According to Mashable, “The trailer for the upcoming Slender Man movie seems to take inspiration from the idea that Slender Man stalks kids and influences them to do terrible, murderous things,” noting the low-budget look of the film (which, at least in some cases, may lend to the appeal of the film). Low budget or not, the trailer for the upcoming movie actually looks pretty decent:
Part of the appeal of Slender Man has to do with the silent anonymity of the character. It is a monster whose frightening appearance is complemented by no grimacing features or growls but instead relies on the eerie power of suggestion in order to make its victims harm themselves and others.
All the more frightening is the fact that this unsettling power of persuasion exhibited in the myth of the character has played out in real life, following a brief moral panic in 2014 surrounding the aforementioned attempted murder in Waukesha, Wisconsin. During the ensuing weeks, similar incidents were reported to somewhat less fanfare from the press, involving a stabbing incident in Cincinnati, Ohio, and a Florida teenager who attempted to burn her family’s home (the associations between these latter incidents and the Slender Man mythos, compared with the murder attempt in Waukesha, is admittedly somewhat vague).

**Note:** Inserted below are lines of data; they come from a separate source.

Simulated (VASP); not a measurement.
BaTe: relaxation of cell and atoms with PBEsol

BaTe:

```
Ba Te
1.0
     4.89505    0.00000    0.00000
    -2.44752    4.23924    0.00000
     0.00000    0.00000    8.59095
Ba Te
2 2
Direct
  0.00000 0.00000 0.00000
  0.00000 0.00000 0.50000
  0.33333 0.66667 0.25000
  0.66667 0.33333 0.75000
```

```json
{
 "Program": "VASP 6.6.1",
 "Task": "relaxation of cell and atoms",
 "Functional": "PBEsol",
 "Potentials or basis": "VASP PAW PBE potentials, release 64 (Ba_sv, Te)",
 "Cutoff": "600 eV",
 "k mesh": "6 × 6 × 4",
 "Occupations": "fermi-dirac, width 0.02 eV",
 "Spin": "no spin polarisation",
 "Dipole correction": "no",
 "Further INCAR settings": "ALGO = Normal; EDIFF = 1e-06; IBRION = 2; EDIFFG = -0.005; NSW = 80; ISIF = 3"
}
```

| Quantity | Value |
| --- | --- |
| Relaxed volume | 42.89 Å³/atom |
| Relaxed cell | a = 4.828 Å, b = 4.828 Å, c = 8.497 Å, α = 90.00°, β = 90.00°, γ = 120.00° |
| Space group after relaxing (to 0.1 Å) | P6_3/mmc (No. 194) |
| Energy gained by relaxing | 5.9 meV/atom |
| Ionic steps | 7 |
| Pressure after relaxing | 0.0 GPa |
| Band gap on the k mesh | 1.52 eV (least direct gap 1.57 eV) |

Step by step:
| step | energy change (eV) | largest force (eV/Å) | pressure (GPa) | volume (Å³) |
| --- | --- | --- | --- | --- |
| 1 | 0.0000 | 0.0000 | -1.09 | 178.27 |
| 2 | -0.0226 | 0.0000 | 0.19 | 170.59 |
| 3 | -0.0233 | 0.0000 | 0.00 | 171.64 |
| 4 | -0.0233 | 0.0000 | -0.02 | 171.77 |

It was similarly suggested that an epidemic of suicides among teenagers and young adults on the Pine Ridge Indian Reservation in 2015 could have been influenced by the Slender Man character. References have been made to a sort of “suicide spirit” in the traditions among the Oglala Sioux tribe, an apparent reference to an entity known as “Walking Sam,” who appears in conjunction with such suicides.
In fact, the Walking Sam stories first emerged several years prior to the appearance or creation of Slender Man, although a few similarities do exist. Several years ago, I received an email from a Federal Government Agent who had attended a town hall meeting in the region and noted that many residents of the reservation in attendance spoke about the “Walking Sam” character.
“I work for the Federal Government and was at a tribal council meeting in Eagle Butte, South Dakota, a couple of years ago at which an elderly woman complained about Walking Sam,” the gentleman explained. This character was described as being some kind of bad spirit “that was causing teenagers to commit suicide.”
“The physical description of what she described sounded like a Bigfoot-type of entity,” the gentleman wrote in his email to me, further noting that he had shared his description of the incident at the town hall with researcher and cryptozoologist Loren Coleman.
It remains to be seen whether the upcoming Slenderman film will capture all of the nuances of the eerie urban legends that have grown around the character in recent years… although from the looks of the trailer, at least they’re off to a good start.